Statistics in Python

Government Analysis Function and Data Science Campus Logos.

Welcome to the Statistics in Python course

General Information

This course introduces the basics of carrying out a statistical analysis in Python. It covers exploratory data analysis and constructing and interpreting linear and generalized linear models. Each chapter builds on the previous one, introducing progressively advanced topics while ensuring practical hands-on experience with relevant Python packages.

Course Materials

The course materials come in several formats:

  • HTML pages such as the one you are reading now

  • Data we will use during the course. It’s highly recommended you create a project with a ‘data’ folder and download all the required datasets before starting the course

You can also navigate to the course Github Repository and clone or fork the website structure for yourself. If you are new to programming and version control, we recommend you remain on the website to gain the best experience.

Software Requirements

  • Python (Version 3.7 or higher)
  • Anaconda
  • The main packages we will be using for this course are:
    - matplotlib==3.3.4
    - pandas==1.1.5
    - scikit-learn==0.24.2
    - seaborn==0.11.1
    - statsmodels==0.12.2

Course Overview

Chapter 1: Exploratory Data Analysis

In this chapter, we will delve into the principles of tidy data and explore the concepts of variables, values, and observations. Learners will use Python to analyze the structure of datasets and differentiate between continuous and categorical variables. We’ll examine the significance of variation and covariation in data and explore their roles within Exploratory Data Analysis (EDA). Visual tools will be leveraged to uncover patterns and relationships in data, enhancing our understanding of variable interactions.

Chapter 2 - Model Basics

This chapter introduces the foundations of statistical modeling. Learners will explore model families, fitted models, and the differences between response and explanatory variables. The process of constructing linear models in Python will be covered, with explanations of key components like slopes and intercepts. Learners will practice extracting parameters from model objects and interpreting tables generated by fitted models. Techniques for assessing model fit, including the use of residuals, Adjusted R-squared, and AIC for model comparison, will also be discussed.

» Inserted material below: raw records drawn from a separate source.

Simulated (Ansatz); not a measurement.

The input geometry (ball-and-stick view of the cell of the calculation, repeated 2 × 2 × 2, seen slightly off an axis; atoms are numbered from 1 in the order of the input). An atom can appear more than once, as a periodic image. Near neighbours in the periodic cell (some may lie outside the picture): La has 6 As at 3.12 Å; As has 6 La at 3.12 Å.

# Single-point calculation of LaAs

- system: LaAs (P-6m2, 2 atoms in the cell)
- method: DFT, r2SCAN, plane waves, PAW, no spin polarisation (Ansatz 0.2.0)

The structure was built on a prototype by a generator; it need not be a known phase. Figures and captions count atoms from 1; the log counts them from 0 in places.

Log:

Chapter 3 - Generalized Linear Models

Building on the basics of linear modeling, this chapter introduces generalized linear models (GLMs). Learners will explore fundamental probability concepts, including random variables and probability distributions, with a focus on their application to real-world data. Common probability distributions, such as binomial, normal, Poisson, and negative binomial, will be discussed. Finally, we will implement generalized linear models in Python, demonstrating their flexibility in handling various types of response variables.